What causes a trace of a product of two projection operators to not be a whole number

Question

Generally it should mean that their product is not a projector itself(correct me if I'm wrong). But is the trace in this case indicative of something else? What does this mean intuitively? Also, if the trace lies between two numbers, is the dimension of the intersection the lower one and why?

Answer 1

The trace of the product can be nicely interpreted in terms of the Frobenius norm (AKA Hilbert-Schmidt) distance between them. For an operator $A$, we have $$ \|A\|_F^2 = \operatorname{tr}(A^*A) = \operatorname{tr}(AA^*), $$ where $A^*$ denotes the adjoint of $A$ (the transpose for real matrices, Hermitian transpose for complex). Let $P_1,P_2$ be orthogonal projection operators with ranges $U_1$ and $U_2$ respectively. Note that $P_j = P_j^2 = P_j^*$ for $j = 1,2$. We compute $$ \|P_1 - P_2\|_F^2 = \operatorname{tr}[(P_1 - P_2)(P_1 - P_2)^*]\\ = \operatorname{tr}[P_1^2 - P_1P_2 - P_2 P_1 + P_2^2]\\ = \operatorname{tr}(P_1^2) + \operatorname{tr}(P_2^2) - \operatorname{tr}(P_1P_2) -\operatorname{tr}(P_2P_1)\\ = \operatorname{tr}(P_1) + \operatorname{tr}(P_2) - 2\operatorname{tr}(P_1P_2) \\ = \dim(U_1) + \dim(U_2) - 2 \operatorname{tr}(P_1P_2). $$ Note also that $\operatorname{tr}(P_1P_2)$ will always be non-negative (generally true for the trace of a product of positive semidefinite operators). The larger $\operatorname{tr}(P_1P_2)$ is, the closer $P_1$ and $P_2$ are, which equivalently means that $U_1$ and $U_2$ are closer to each other. The smallest possible trace occurs if and only if $U_1$ and $U_2$ are mutually orthogonal subspaces, and the largest possible trace occurs if and only if one subspace contains the other. Note that $$ \operatorname{tr}(P_1P_2) \leq \sigma_\max(P_1)\operatorname{tr}(P_2) = \operatorname{tr}(P_2), $$ so that $\operatorname{tr}(P_1P_2) \leq \min\{\operatorname{tr}(P_1), \operatorname{tr}(P_2)\}$.

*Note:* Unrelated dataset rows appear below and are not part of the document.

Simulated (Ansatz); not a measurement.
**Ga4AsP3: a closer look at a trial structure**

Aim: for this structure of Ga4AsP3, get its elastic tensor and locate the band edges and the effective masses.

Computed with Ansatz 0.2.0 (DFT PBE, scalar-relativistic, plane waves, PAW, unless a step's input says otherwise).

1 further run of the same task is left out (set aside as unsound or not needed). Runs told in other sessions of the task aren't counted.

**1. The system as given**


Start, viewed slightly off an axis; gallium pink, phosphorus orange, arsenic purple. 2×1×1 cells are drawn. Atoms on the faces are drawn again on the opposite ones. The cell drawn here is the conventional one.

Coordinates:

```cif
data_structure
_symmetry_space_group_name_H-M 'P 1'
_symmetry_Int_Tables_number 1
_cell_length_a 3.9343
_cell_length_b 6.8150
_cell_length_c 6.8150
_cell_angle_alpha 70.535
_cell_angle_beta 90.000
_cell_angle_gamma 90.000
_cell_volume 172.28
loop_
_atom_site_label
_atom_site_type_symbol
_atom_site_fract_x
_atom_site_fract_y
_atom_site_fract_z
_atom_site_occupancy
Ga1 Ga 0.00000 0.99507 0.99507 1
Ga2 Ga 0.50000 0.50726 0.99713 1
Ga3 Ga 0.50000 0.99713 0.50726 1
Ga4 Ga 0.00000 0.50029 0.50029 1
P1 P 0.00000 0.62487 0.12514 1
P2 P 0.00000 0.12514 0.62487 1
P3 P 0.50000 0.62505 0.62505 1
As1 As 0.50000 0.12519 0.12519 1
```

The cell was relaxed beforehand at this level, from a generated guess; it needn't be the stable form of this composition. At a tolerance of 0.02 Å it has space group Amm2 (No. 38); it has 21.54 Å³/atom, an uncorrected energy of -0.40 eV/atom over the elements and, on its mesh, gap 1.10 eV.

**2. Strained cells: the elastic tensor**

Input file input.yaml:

Note that in general, $P_1P_2$ will be an orthogonal projector if and only if $P_1P_2 = P_2P_1$, which occurs if and only if $U_1$ can be decomposed as $U_1 = W_1 + W_2$ with $W_1 \subset U_2$ and $W_2 \subset U_2^\perp$. In this case, we can guarantee that the trace of a product is an integer, but this is not the only case where the trace of the product is an integer. As a counterexample, consider the projections in $\Bbb C^{4 \times 4}$ given by $$ P_1 = \pmatrix{I_2 & 0\\0&0}, \quad P_2 = \frac 12 \pmatrix{ I_2 & I_2\\I_2 & I_2}, $$ where $I_2$ denotes the size-2 identity matrix. Here, we have $\operatorname{tr}(P_1P_2) = 1$, but $U_1 \cap U_2 = \{0\}$. Also, $\dim(U_1) = \dim(U_2) = 2$.

If the trace lies between two numbers, is the dimension of the intersection the lower one and why?

The answer to this is no. In fact, we can have any value for the trace $0 < \text{tr}(P_1P_2) < \dim(U_1)$ while having $U_1 \cap U_2 = \{0\}$. Generalizing the above, for any real $\theta$ with $0 < \theta < \pi/2$ and integer $k$, consider $$ P_1 = \pmatrix{I_k & 0\\0 & 0}, \quad P_2 = \pmatrix{\cos^2 \theta I_k & \cos \theta \sin \theta I_k\\ \cos \theta \sin \theta I_k & \sin^2 \theta I_k}. $$ We have $\dim(U_1) = \dim(U_2) = k$, $U_1 \cap U_2 = \{0\}$, and $\operatorname{tr}(P_1P_2) = k\cos^2\theta$.

For small values of $\theta$, $\operatorname{tr}(P_1P_2)$ is close to its theoretical maximum of $k$ despite the spaces having an empty intersection because these subspaces are "close" in the sense that the canonical angles between them are small.